I think this has purposefully hidden from us. Too many answers, I think, if a dunyain such as Kellhus looked into the faces/souls of Nonmen and told us what he say. The idea of the Darkness that Comes Before affecting all things is very central, and the nonman preceded the men of Eanna more completely than anything else.
The Nonmen preceding the Eannean Men does not necessarily mean that they themselves would not be just as susceptible to the Principles of Causality and the vagaries of history and evolution, though {even though they claim they can decide to leave at any time}. Anyone as adept as Kellhus at peering into the Darkness would likely be able to peer into the Darkness that precedes the Nonmen, it would just be a slightly more strenuous effort perhaps {lacking a Nonman equivalent to the Unmasking Room in the Ishual and other things}. But this doesn't mean such Sight would be impossible.
The "What Came Before" segments in the books always mention Nonmen having reached a pinnacle of civilization while men roamed the wilds wielding stone tools and dressing in furs. But any cultural zenith implies a gradual / historical development from preceding eras. The institutions / relationships of Kings and Ishroi and Quya mages
must have their roots somewhere before the apogee of Nonman Civilization, just as much as the caste-system and jnan must have roots before the height of Three Seas Civilization...
Even though the Nonmen could have witnessed the evolution of Men from Beasts throughout the ages,
this doesn't mean that they are any less subject to the Principle of Before and After... i.e., the "modern Nonmen" of the Cuno-Inchoroi Wars
must have been built upon preceding generations of Nonmen back into the depths of history...
It does not make sense for Nonmen to simply incarnate, or appear, at the summit of their civilizational development.
Unless they did not, in fact, ever evolve and are artificial in some sense.In short: Nonmen and Nonmen Society must be derived from something that Came Before, due to the Causality Principle. If not, this has wide reaching implications for the Causality Principle and Earwa as a whole. Although it seems that the Nonmen are as oblivious to their ultimate origin as humans are to theirs.
Not sure I understand where these questions are coming from. How would you answer these?
I'd say it wouldn't be too terribly unlikely that two unrelated species evolved similarly. Fish and dolphins, for example. Personally, I hope there is some kind of not too distant link between them (go back far enough and everything has a common ancestor. I'd prefer a somewhat more recent ancestor )
The questions, they come from the darkness...

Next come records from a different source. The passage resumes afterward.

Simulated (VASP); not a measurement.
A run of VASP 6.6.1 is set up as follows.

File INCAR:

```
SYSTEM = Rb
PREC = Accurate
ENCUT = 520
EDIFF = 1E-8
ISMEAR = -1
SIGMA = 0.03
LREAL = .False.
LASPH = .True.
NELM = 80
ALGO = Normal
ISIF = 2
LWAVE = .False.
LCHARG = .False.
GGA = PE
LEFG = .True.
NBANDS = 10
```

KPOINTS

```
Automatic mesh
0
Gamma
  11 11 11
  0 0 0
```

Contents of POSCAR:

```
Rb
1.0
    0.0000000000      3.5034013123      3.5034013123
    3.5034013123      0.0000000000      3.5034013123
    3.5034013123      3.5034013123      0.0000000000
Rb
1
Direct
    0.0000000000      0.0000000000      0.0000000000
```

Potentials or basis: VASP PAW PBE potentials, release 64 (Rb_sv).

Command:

But yeah, there may be indications in the text that we've overlooked that Nonmen could be evolved from a more bestial ancestor... This ancestor could be a close relative to the ancestor of Men or something else entirely {in which case their superficial similarities to Men would be incidental, as opposed to ancestral}.
Think of it this way... could be a species of proto-ape from which Nonmen and Men both branched off and evolved from. Or Men could be derived from an ape-ancestral with Nonmen somehow being evolved from a hairless, subterranean creature. I know that's probably a stretch but it does throw the difference between the species in a new light.
But if neither is the case, then it would seem to indicate that the Nonmen had somehow been engineered or designed instead of evolved...
Which would, of course, really change the scope of the setting and the relationships between the races / gods.
I prefer my aliens to be alien. I'd be extremely surprised if the humaniod form was dominant on other planets, in the Earwaverse or IRL.
The Humanoid form appears to have cropped up at least twice in two separate examples on Earwa, Men and Nonmen...
"Seem to". I think this notion comes from the fact that our view of Nonmen comes from the men who came in after they where already defeated. I think the young nonmen of eons past worshiped Gods i a manner similar to men.
Good point.
Its mentioned in the books that Nonmen cannot see paintings, which is why they only do carvings. Take from that what you will.
I feel like their colors are largely muted or near-grayscale, with perhaps some exceptions with bronze or copper {the Copper Tree of Siol, etc.}. Color has significant implications for language and communication though, at least for Men. So for Nonmen their muted world's characteristics would have to be read in entirely alien ways.... i.e.. a mineral would not reveal itself to be copper or bronze just by noting its color, they would have to deduce its mineral properties in some other fashion.
I'd have to look up this part and read it again to answer this. Or you could provide a quote and/or reference so I can be as lazy as possible 
Upraised palms braced his every step. Blank eyes studied his every angle. The Nonmen who had authored this place possessed more than a fascination with the living form; it had been their obsession. Everywhere, they had cut their image into the dead stone about them, transforming the suffocating weights that hemmed them in into extensions of themselves. And Kellhus realized: the mansion itself had been their devotional work--their Temple. Unlike Men, these Nonmen had not rationed their worship. They did not distinguish between prayer and speech, idol and statue ...
Which spoke to their terror.
{TTT, p. 316-317, RSB}
Bakker's emphasis in italics, mine in bold.The Nonmen do not sequester religion / worship into a certain societal niche, all of their activities are religious / worshipful in nature. They are obsessed with the living form, beyond mere fascination, and this indicates their terror.... But terror of what? Terror of being flesh and blood? Or terror of the living form's connection with the Outside, and the potential of Damnation?